12  Master BMF

The Master BMF is a single-row-per-EIN view consolidating every nonprofit ever observed across both the current monthly IRS BMF pipeline and the legacy NCCS 501CX-NONPROFIT-PX pipeline. It is a derived artifact — the per-vintage processed CSVs remain the source of truth for historical detail.

12.1 Motivation

The processed BMF outputs are vintage-specific: there is one CSV per month (current) and one CSV per scraped legacy snapshot (1989–2016). For many downstream uses — particularly geocoding — what matters is “every EIN that has ever been a recognized nonprofit, with its most recent address.” Stacking 100+ vintages and deduplicating to one row per EIN is exactly that view.

12.2 Schema

The Master BMF has the union of the current and legacy processed schemas, plus seven new columns that describe each EIN’s appearance across vintages:

Column Type Description
bmf_source char current or legacy — pipeline that produced the surviving record
bmf_vintage_ym char(7) YYYY-MM of the vintage providing the surviving row (= last_vintage_ym)
first_vintage_ym char(7) Earliest vintage (YYYY-MM) in which the EIN was observed
last_vintage_ym char(7) Latest vintage (YYYY-MM) in which the EIN was observed
first_year_in_bmf int YEAR(first_vintage_ym) — convenience for filtering
last_year_in_bmf int YEAR(last_vintage_ym)
bmf_vintages_observed int Count of vintages in which this EIN appeared (≥ 1)

Columns from the legacy slim per-vintage schema that don’t exist in the current schema are filled with NULL for current-sourced rows, and vice versa. DuckDB’s union_by_name handles this automatically.

12.3 Dedup logic

ROW_NUMBER() OVER (
  PARTITION BY ein
  ORDER BY bmf_vintage_ym DESC, bmf_source ASC
) = 1

For each EIN, keep the row from the newest vintage. When the same vintage_ym appears in both pipelines (the 2014–2016 overlap window where current-IRS extracts and NCCS legacy snapshots both exist), the current pipeline wins because its schema is richer (full IRS BMF fields vs. NCCS-curated subset).

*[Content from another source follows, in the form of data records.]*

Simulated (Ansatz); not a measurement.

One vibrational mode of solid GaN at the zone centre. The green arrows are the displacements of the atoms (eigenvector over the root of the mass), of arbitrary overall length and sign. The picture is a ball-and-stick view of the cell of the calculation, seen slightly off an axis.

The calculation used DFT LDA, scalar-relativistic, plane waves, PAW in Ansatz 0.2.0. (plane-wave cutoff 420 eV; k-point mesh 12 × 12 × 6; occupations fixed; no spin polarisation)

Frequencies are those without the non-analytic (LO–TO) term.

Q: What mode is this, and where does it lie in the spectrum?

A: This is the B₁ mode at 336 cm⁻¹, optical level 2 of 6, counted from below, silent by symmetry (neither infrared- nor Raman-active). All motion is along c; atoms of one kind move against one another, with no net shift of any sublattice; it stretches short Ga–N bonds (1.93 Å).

'current' < 'legacy' alphabetically, so bmf_source ASC is the correct tiebreaker.

12.4 Inputs

The build reads CSVs directly from S3 via DuckDB’s httpfs extension:

Pattern Source
s3://nccsdata/processed/bmf/YYYY_MM/bmf_YYYY_MM_processed.csv current
s3://nccsdata/processed/bmf-legacy/YYYY_MM/bmf_legacy_YYYY_MM_processed.csv legacy

Both come from the existing pipelines (run_pipeline.R and run_legacy_pipeline.R respectively) and are not regenerated by the master build — Master is purely a stack-and-dedup over their outputs.

12.5 Outputs

Local path S3 path
data/master/bmf_master.parquet s3://nccsdata/master/bmf/bmf_master.parquet
data/master/bmf_master.csv s3://nccsdata/master/bmf/bmf_master.csv
data/master/bmf_master_data_dictionary.csv s3://nccsdata/master/bmf/bmf_master_data_dictionary.csv
data/quality/bmf_master_quality_report.json s3://nccsdata/master/bmf/bmf_master_quality_report.json

The parquet is zstd-compressed for distribution efficiency. The CSV is the same rows, useful for spreadsheet tools.

12.6 Quality checks

Reported by R/quality/master_post_checks.R:

  • total_rows == distinct_eins (hard gate — must hold or the build fails)
  • Rows by bmf_source
  • Histogram of bmf_vintage_ym (which vintages contributed surviving rows)
  • Year range over first_year_in_bmf and last_year_in_bmf
  • Distribution of bmf_vintages_observed
  • Per-column non-null percentage

12.7 Update cadence

Rebuild the Master BMF after each new monthly current BMF lands. The legacy half is static (no new vintages will be produced), so the incremental cost each month is reading one new monthly CSV plus restacking everything else. With DuckDB on a c5.18xlarge, the full build runs in a few minutes — there is no need for an incremental strategy.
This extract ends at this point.